Monday, 15 May 2023

Not traditional Tories at all

 

There seems to be an ongoing battle in Sunak’s cabinet between those who think that feeding the population is on the whole a good idea and those who are so ideologically opposed to immigration that they think that it is better to let food rot in the fields than to allow businesses to recruit people to collect it. As has become the norm in the Tory Party, it seems that the ideologues are winning. Since Sunak has the power to override or sack the Home Secretary any time he wishes, it is reasonable to conclude that he is on the side of the ideologues, for the time being at least.

Braverman’s core argument seems to be that we should train up UK workers as HGV drivers, fruit pickers, and butchers rather than rely on attracting people from elsewhere to fill those jobs, and that’s the way to build a “high-skilled, high wage economy that is less dependent on low-skilled foreign labour”. The logic involved in that – that training people to do jobs which she obviously regards as low-skilled helps to increase skills and wages  escapes me, but let’s leave that to one side.

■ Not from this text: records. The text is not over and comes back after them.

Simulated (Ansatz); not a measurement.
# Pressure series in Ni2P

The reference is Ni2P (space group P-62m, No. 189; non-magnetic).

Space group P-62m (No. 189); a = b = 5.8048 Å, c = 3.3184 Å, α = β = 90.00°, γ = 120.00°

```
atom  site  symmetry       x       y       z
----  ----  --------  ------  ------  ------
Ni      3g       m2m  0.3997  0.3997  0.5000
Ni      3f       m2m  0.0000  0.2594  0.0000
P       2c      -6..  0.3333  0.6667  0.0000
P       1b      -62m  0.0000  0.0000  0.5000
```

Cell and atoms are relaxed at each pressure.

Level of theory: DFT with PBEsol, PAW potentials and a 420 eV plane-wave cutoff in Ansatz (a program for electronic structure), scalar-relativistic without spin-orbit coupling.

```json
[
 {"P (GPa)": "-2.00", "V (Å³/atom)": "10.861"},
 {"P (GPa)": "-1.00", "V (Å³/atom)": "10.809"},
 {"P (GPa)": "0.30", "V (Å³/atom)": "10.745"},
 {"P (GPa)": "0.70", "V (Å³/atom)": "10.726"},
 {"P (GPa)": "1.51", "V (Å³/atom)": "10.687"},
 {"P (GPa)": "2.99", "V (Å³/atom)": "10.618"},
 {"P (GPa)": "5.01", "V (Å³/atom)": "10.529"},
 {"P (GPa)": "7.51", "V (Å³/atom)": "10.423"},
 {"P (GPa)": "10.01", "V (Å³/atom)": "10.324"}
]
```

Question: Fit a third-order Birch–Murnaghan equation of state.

One of the issues raised by her apporoach is this: to what extent should people be free to choose their occupations rather than being ‘encouraged’ or even compelled to do those jobs which are available? Clearly, it cannot be a completely open choice – if 50 million of the UK’s citizens chose to become cobblers, we’d have an excess of shoes and a shortage of just about everything else. But neither do most of us want to see the type of command economy which marks people out as they leave school, allocating them to occupations according to need. In the real world, as a matter of fact, it tends to be the case that the children of the most well-off in society have rather more choice about how to earn their living than do those from poorer homes. There is another ideological component underlying that: for the political right (accepting the limitations and reservations about using such simplistic terms as left and right), the masses (but not themselves or their families, obviously) are there to serve the needs of the economy, whilst for the political left, the economy is there to enable people to achieve fulfilment as individuals. (As an aside, it’s a distinction which obviously places the modern Labour Party as one of a number of competing brands on the political right.)

In practice, things are not quite as black and white as that and, in the economy as currently constituted, we need a mechanism of some sort to decide how to fill those jobs which need filling, whilst avoiding a glut of cobblers. For the Conservative Party and Labour Party alike, the traditional answer is that ‘the markets’ should solve the problem. Shortages in one occupation should lead to increased wages, whilst surpluses in another should see pay falling behind. Looking at the actions of the current government, that begs the question: are they really traditional Tories at all? Deliberately holding wages below the rate of inflation (and thus making those receiving them poorer) in occupations where there is a clear and growing shortage is the reverse of what free market ideology suggests should happen. Their approach increasingly seems to be one of compulsion and direction in which the population does as it is told to serve those who wield economic power; but that only underlines the extent to which they have moved away from a belief in market forces towards authoritarianism. Braverman is just the most egregious example.